Dana Alkhouri

By Zoë Eitel
Multiple internships, a paralegal certification and a Double Demon education have led Dana Alkhouri to a career where she is able to combine her skills in research, her dedication to hard work and her passions for news and journalism.
Dana works at ABC News in New York as an Anchor and Production Associate/Assistant for World News Tonight with David Muir where she conducts research, reaches out to sources and does additional editing and cutting. Because the show is live and covers breaking news, Dana and the rest of the team have to be ready to make changes to the scripts at a moment’s notice and be careful to avoid mistakes, which she says is scary but cool.

Anchor and Production Associate/Assistant

at ABC News World News Tonight with David Muir

BA Political Science and International Communication 2018 

MA Public Policy with Journalism Independent Study 2019

“When the show is live at 6:30, I’m on set standing right next to the writer, helping pass along scripts to David Muir just in case anything changes in the line up,” Dana says. “Everything fluctuates in a way, so if there’s a breaking story and it hits at 7, we’re going to run through and do a whole new show because we need to cover it.”
Dana was attracted to the news industry because she saw it as a good way to combine her undergraduate degree in political science and international communication with her master’s in public policy with an independent study in journalism. She also held multiple news-related internships while she was attending DePaul and says she has those to thank for pushing her to continue in the industry.
Internships at NBC Chicago and ABC Chicago led Dana to a fellowship at Bustle in New York. When interviewing for that fellowship, Dana was told that her supervisor was attracted to her resume because of her background in news and the supervisor saw that as unique.

“I became a Double Demon because of how great DePaul was to me.”
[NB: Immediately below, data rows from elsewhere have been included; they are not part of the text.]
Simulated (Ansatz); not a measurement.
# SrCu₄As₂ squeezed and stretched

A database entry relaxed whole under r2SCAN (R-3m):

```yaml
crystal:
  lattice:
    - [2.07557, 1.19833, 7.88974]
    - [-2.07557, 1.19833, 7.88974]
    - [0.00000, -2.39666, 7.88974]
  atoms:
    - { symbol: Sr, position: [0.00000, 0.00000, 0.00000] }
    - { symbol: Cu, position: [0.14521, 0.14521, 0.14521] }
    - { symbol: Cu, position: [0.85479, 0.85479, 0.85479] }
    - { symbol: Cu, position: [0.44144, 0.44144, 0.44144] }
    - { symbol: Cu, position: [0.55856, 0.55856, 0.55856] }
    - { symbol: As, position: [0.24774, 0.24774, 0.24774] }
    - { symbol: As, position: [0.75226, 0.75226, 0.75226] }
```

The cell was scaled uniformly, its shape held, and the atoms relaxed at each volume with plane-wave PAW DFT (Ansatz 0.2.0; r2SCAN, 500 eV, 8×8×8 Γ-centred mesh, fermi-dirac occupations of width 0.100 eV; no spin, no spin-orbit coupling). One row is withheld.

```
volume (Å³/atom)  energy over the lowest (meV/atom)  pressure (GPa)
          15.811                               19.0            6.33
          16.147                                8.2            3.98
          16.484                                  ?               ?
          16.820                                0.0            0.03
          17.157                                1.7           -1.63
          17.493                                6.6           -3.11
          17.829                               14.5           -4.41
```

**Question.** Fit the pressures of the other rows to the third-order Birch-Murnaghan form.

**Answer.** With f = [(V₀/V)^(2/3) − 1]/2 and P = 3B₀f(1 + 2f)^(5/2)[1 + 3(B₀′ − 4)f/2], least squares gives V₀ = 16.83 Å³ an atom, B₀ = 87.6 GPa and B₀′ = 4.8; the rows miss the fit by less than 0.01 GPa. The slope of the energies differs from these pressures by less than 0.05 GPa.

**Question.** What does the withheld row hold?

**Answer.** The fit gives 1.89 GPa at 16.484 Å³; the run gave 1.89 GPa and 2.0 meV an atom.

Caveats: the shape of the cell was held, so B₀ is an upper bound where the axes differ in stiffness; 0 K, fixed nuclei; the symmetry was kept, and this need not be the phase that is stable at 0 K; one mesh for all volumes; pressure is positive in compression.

While at Bustle, Dana not only got experience in a digital media group, but she also received an unexpected call that would lead to her next opportunity.
“When I was in New York, I got a call from someone at Disney, and they were like, ‘We know you’re coming back to finish your master’s, do you want to come back and work at ABC in Chicago?’” Dana says. “It was very unheard of for an intern to get called back, and I did that internship for a whole year until I graduated and came back to New York and got this job with World News Tonight.”
Dana credits her references and recommendations for helping her land the opportunities she’s had, but acknowledges that it was also up to her to take advantage of the networks and connections she was making.
“People can open doors for you, but it’s on you to keep those doors open,” she says. “Someone could put your name out there, but you have to make your name stand for something.”
When Dana became a Double Demon, she decided to add an independent study in journalism on top of her graduate degree. Though it took a lot of work to get it approved and completed, she learned a lot that has helped her in her career so far.
“It was really teaching me the mechanics to then eventually go into what I’m doing now and teaching me what it takes because script writing is not just writing an essay, it’s a completely different type of style,” Dana says. “You have to fit so much information into one sentence. That’s a skill.”
At DePaul, she also completed a paralegal certification because she thought she might like to continue on to law school, but after completing the certification and working briefly as a paralegal, she decided that career path wasn’t for her.
“It was just not for me and I don’t want to say it didn’t make me happy, you just have to do these things to figure out if it’s exactly what you want to do,” she says. “I’m really glad I did that because I could have done all my LSAT prep and went to law school and graduated and realized ‘Wow, I actually don’t want to do this.’”
Dana has taken a lot of different steps in the path to where she is now in her career and where she’s going, but she doesn’t advise students to try to copy what she’s done in order to follow in her footsteps.
“Don’t look at my LinkedIn or my resume and say, ‘I want to do exactly what this girl did,’” she says. “Everyone’s path is different.”